Writing for the San Francisco Chronicle, Christina Ammon goes exploring one of Morocco's lesser known delights - fine wine.
|Photo: Christina Ammon
After three sober months in Morocco, my liver was healthy - but my teeth were in trouble. The country's beverage of choice - a gunpowder tea jammed with mint - comes sans alcohol, but is spiked with a minimum of six sugar cubes. No sooner had I made peace with this Berber whiskey (as the locals call it), than a longtime expat told me about a winery just a 40-minute drive or train ride from my base in the Fez Medina. I was dubious. "They make wine," he assured me. "Good wine."
If the grape moonshine usually associated with Morocco's back alleys hasn't earned column inches in Wine Spectator, it's understandable: Sommeliers don't exactly flourish in Islamic countries, where alcohol is ummul-khabaith - the root of all evil. But in the past 15 years, two progressive kings have invited French winemakers to lease prime land, and a wine industry has begun to flourish.
Wine tours are not touted like camel trips in the Sahara or Berber village treks. Though the wineries are within easy reach of the major cities such as Marrakech, Casablanca and Fez, an informal ban on advertising means that tour operators must peddle wine trips discreetly.

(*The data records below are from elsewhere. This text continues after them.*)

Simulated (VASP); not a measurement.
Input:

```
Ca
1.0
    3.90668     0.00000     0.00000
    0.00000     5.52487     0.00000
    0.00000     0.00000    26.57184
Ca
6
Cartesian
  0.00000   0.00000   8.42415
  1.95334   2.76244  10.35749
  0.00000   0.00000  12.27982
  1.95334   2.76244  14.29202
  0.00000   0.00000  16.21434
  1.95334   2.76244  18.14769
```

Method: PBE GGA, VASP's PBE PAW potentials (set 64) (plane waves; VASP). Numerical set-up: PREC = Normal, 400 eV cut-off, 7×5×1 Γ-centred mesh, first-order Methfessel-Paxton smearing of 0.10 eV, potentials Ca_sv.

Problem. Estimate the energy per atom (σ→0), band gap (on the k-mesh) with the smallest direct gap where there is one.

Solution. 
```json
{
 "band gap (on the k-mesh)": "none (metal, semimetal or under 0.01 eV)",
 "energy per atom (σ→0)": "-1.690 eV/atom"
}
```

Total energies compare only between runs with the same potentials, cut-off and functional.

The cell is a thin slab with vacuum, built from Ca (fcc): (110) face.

|Volubilis - Photo Suzanna Clarke|
"If we openly advertised the tours within Morocco, our business would be seen to be as disrespectful," said Michele Reeves, who runs a tour company called Plan-It Fez. Guides often pair visits to the wineries with other adventures, such as tours of the historic city of Moulay Idriss or the Roman ruins of Volubilis, a UNESCO World Heritage Site.
"We try to remain low-key about wine," Reeves said. "But in reality we are excited to be a part of this burgeoning industry that offers an interesting insight into the contradictions that take place in the country."
Like so many of Morocco's splendors, the country's wine industry is dressed in plain clothes. You've got to know where to look.